I have a Toshiba U940. It originally came with a hard drive and a 32GB Msata SSD installed. I took both out and replaced the HDD with an SSD. I then tried to put the Msata SSD back in (I booted into Gparted and deleted the partitions on the Msata and created one single unformatted partition) However, all I get now is a bluescreen at the Windows logo and a restart. I cannot change the hard drive configuration in the BIOS, the AHCI/RAID option is not available and does not exist. I'm assuming this has something to do with my blue screens. I have tried a few registry tweaks to no avail and also installed Intel Rapid Storage drivers. Nothing works. The system boots fine when the Msata is removed. I'm stuck.

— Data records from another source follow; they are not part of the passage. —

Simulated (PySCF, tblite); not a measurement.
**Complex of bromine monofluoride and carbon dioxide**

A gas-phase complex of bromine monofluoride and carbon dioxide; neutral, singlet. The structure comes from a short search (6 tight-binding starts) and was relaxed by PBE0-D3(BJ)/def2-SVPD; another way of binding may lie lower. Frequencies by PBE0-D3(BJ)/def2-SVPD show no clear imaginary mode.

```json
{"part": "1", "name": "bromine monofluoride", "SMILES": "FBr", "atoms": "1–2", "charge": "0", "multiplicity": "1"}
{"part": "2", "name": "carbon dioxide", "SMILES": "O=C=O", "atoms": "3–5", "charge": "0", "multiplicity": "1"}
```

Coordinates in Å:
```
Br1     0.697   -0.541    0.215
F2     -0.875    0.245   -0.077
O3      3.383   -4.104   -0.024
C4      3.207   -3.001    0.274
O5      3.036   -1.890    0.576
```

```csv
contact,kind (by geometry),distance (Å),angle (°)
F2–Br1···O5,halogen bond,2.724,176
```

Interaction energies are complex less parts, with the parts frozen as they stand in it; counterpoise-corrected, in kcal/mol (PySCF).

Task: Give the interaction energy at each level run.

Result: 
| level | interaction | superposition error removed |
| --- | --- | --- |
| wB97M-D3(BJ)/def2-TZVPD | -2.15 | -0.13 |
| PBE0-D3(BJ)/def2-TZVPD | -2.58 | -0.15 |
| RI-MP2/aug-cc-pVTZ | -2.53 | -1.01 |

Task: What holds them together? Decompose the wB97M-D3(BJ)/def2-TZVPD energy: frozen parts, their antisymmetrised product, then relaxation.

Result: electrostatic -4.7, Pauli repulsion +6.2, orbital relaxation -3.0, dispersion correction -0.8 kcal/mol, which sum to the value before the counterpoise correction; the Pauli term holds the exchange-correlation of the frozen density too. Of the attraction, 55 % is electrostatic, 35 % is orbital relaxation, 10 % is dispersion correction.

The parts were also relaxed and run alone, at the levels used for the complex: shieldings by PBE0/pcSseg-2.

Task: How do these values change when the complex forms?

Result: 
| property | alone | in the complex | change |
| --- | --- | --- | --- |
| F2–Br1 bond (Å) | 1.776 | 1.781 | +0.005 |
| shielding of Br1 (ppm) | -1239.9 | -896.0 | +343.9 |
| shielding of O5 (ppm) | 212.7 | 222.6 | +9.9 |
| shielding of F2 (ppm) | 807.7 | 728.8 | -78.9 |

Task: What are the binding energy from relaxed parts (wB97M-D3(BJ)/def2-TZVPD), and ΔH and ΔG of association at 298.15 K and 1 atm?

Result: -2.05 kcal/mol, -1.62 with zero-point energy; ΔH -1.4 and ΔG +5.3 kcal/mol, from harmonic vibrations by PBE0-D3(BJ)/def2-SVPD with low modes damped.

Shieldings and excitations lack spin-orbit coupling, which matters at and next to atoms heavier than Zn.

I'd say leave the mSATA SSD out if you only want to use it for caching, your PC won't feel any faster with the mSATA in now that your main drive is an SSD.
Is Windows expecting the msata to be available as a cache device and as you've repartitioned it the calls to set the caching up fails. Try turning off caching (no idea how mind. Suspect it'll be a bios setting but could be in Windows?) and then installing the msata. I'm assuming you want to use the msata as additional storage space, as Lancer says caching with a primary ssd won't reap any notable benefits. Edit: http://forums.whirlpool.net.au/archive/2023589 Seems possible to disable hybrid mode, rapid start and rapid response.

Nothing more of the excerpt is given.